Even non-paying users are worth something to the admen

As it promised to do before Christmas, Spotify has dropped restrictions on free listening with the celestial jukebox - but it's also removed restrictions on free desktop listening, too.

Previously the service capped the number of hours you could listen to music without a subscription. That listening contained advertisments, of course. To remove ads and gain offline access, you could buy a day pass, or take out a monthly subscription.

How could Spotify ditch that model?

Industry sources suggest that Spotify's maturing advertising sales operation - and a different advertising marketplace - have helped it to increase its advertising rates, and thus pay the royalties required by record companies and music publishers. From your listening profile it has always been possible to guess whether you're a well-heeled broadsheet-type reader or an impecunious, debt-laden student. But mobile also allows location-based advertising to come into play.

This is corroborated in a couple of ways. Academic David Touve has been going over the economics of digital streaming music services here, suggesting an active free Spotify listener may be worth $24 a year. That's far below the value of a (US) broadcast radio listener – but more than a Pandora listener.

And Spotify's director of economics Will Page – formerly of the Treasury and PRS – points out in a Spotify report that the advertising market is bouncing back from five years in the doldrums.

Spotify and other digital streaming services have come under increasingly vocal criticism from artists, including Talking Heads frontman David Byrne. Byrne wrote in the Guardian that record companies have been too keen to embrace the services – often using opaque equity deals – that sell musicians short.

"It seems to me that the whole model is unsustainable as a means of supporting creative work of any kind. Not just music. The inevitable result would seem to be that the internet will suck the creative content out of the whole world until nothing is left. Writers, for example, can't rely on making money from live performances – what are they supposed to do? Write ad copy?", he said.

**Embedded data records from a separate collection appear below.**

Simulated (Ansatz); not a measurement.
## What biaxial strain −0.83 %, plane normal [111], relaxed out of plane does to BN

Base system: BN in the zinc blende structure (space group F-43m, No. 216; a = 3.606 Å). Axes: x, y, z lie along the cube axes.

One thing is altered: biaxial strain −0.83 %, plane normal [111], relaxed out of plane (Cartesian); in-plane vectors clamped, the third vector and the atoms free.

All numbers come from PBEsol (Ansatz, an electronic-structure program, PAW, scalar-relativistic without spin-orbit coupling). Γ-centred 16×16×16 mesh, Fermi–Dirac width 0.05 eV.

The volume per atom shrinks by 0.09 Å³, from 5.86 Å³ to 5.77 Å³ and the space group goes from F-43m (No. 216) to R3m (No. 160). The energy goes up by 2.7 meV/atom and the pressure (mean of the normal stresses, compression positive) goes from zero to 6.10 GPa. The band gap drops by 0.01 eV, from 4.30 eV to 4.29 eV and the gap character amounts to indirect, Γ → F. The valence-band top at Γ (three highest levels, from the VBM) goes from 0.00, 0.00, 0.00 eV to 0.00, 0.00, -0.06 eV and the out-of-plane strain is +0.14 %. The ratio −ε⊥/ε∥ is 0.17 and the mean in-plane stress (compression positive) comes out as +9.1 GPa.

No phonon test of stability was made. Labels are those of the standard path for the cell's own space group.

Yet pricing music has always been tricky. At one end of the scale are a small-ish number of music enthusiasts who are happy to fork over significant wads of cash: the mythical "Fifty Quid Bloke". Price is irrelevant here - they're mad for music and have in recent years been paying a premium for vinyl.

At the other end of the scale, just over half of the UK public never buys any recorded music at all - it's happy hearing what it hears on the radio or in pubs and clubs and shopping centres. Yet all that streamed music being enjoyed for free nevertheless created revenue for artists too - even though cash wasn't being handed over.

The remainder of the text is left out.